Category Archives: Digital Collections

Resource: The Modernist Journals Project

The Modernist Journals Project, a collaboration between Brown University and the University of Tulsa, serves as a digital archive for literary magazines, “little magazines,” and assorted periodicals vital to the shaping of modernism.  Those interested in modernist women writers will find a treasure trove of material, such as magazines focused on feminism, like The Freewoman, and magazines featuring the writing and editing of prominent women like Katherine Mansfield and Harriet Monro.

Resource: The Modernism Lab

The Modernism Lab is a virtual space at Yale University dedicated to collaborative research into the roots of literary modernism. The lab seeks, by a process of shared investigation, to describe the emergence of modernism out of a background of social, political, and existential ferment. The project covers the period 1914-1926, from the outbreak of the first world war to the full-blown emergence of English modernism. The Lab has supported undergraduate classes on Modern Poetry, the Modern British Novel, Modernist London, and Joyce’s Ulysses, and a graduate course in English and Comparative Literature, “Moderns, 1914-1926,” as well as a class on modern German literature at the University of Notre Dame. Students in the classes have contributed materials to the website and used it as the platform for their research. The main components of the website are an innovative research tool, YNote, containing information on the activities of 24 leading modernist writers during this crucial period and a wiki consisting of brief interpretive essays on literary works and movements of the period.

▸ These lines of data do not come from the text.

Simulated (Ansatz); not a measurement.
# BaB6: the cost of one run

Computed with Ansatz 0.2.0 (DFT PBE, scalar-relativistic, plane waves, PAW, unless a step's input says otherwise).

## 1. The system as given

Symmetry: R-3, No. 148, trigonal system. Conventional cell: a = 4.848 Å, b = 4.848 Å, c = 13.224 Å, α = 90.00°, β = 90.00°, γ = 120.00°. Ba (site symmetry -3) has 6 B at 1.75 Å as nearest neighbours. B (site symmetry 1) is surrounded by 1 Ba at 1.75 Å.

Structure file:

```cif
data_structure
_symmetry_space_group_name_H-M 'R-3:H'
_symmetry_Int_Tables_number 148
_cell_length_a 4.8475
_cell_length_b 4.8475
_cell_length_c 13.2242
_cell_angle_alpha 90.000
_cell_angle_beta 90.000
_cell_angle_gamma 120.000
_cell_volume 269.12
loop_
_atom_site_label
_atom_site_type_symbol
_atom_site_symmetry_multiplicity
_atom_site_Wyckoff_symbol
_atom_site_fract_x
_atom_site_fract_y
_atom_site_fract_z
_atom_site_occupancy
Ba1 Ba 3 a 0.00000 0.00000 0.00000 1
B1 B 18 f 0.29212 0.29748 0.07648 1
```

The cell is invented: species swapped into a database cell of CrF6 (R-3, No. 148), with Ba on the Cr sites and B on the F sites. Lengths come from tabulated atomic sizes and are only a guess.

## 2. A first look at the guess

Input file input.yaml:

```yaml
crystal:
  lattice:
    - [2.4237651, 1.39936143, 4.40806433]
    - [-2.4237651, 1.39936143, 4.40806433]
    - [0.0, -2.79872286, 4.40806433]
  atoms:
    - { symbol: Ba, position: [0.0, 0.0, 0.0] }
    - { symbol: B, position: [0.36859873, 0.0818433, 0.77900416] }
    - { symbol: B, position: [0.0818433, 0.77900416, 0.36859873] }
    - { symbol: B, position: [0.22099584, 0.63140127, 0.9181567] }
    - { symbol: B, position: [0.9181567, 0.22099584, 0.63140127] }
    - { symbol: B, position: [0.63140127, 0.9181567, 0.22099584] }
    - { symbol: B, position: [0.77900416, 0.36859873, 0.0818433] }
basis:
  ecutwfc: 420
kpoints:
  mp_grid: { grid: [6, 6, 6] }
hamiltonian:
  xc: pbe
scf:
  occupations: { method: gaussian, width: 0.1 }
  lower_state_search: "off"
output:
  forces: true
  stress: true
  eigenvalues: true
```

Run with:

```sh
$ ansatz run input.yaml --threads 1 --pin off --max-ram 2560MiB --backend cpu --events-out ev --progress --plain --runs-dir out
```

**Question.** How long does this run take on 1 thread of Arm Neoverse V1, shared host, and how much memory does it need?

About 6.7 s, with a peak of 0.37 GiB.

The project as a whole aims to reconstitute the social and intellectual webs that linked these writers—correspondence, personal acquaintance, reading habits—and their influence on the major works of the period. We are interested, too, in broadening the canon of works studied in the period by paying attention to minor works by major authors, major works by minor authors, and works that may have been influential in their time but that are no longer much read.